The weekend’s success was set in stone for Rango, which unites director Gore Verbinski with actor Johnny Depp once more, and managed a very solid $38 million. The Pirates of the Caribbean series has grossed altogether approximately $2,614,000,000, and had such a large impact that Disneyland and Disneyworld both adjusted the famous, and much loved ride, to include characters from the series. Not to mention the next one is going to add to the gargantuan pot. The Ring, also directed by Verbinski, made a respectable $200 million profit, and was considered particularly by audiences to be incredibly chilling. And then you have the late success of Johnny Depp, who can make money almost effortlessly. The flock of eager fans that will gather in theatres just to see Depp is startling, and then with the Academy Award win for costume design, we all still have Alice in Wonderland fresh in our minds. That film, with a $200 million production budget, grossed just over $1 billion dollars. So the scale of profit between this team of Verbinski and Depp is absolutely unbeatable, and was once again proven this weekend.

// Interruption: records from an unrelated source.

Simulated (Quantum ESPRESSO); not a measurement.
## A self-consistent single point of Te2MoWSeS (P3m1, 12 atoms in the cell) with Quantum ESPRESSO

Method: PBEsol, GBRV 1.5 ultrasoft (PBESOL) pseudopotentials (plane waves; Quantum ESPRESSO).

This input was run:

Only in the face of Rango could The Adjustment Bureau lose first on its opening weekend. The marketing campaign was so heavy, and revealed a somewhat fresh plot that we can all immediately identify with—taking charge of our fate, and against all odds fighting for someone we love. The film also stars the man born to play Jason Bourne, Matt Damon—who had a role in Best Picture nominated True Grit, which garnered a $177 million profit. The last time The Adjustment Bureau director George Nolfi wrote anything was the third installment of the Jason Bourne franchise, and was considered by many the most pivotal and effective of the series. It helps that his directorial debut is for a script he wrote himself, since it generally helps that the director already understands the depth of the screenplay. Despite everything going for the film, it just so happens that the timing of release placed it against the bigger fish on opening weekend. Unfortunately, Rango will be more than capable of enduring, while The Adjustment Bureau will be left to topple against the equally marketed sci-fi film Battle: Los Angeles.

Beastly is essentially a retelling of a story that did not need to be retold, and although the intrigue of a live-action Disney story seemed enough for audiences to place it third in the top box office, the response of critics and audiences has generally been with for the most part between contempt and minimum acceptance. With almost no remarkable cast members, and the writer-director of Phoebe in Wonderland spearheading the project, the film should be gone altogether by next week, as its significance dwindles—although the low amount of marketing considers if the movie started very significant at all.

Hall Pass dropped to fourth this weekend expectedly, but not before grabbing up the publicity of being very temporarily number one in the top box office. I was personally startled, and at first did not believe it, when I saw a trailer titling Hall Pass number one in the country. I suppose it got a hall pass to be significant for a few days before everything fell back into order.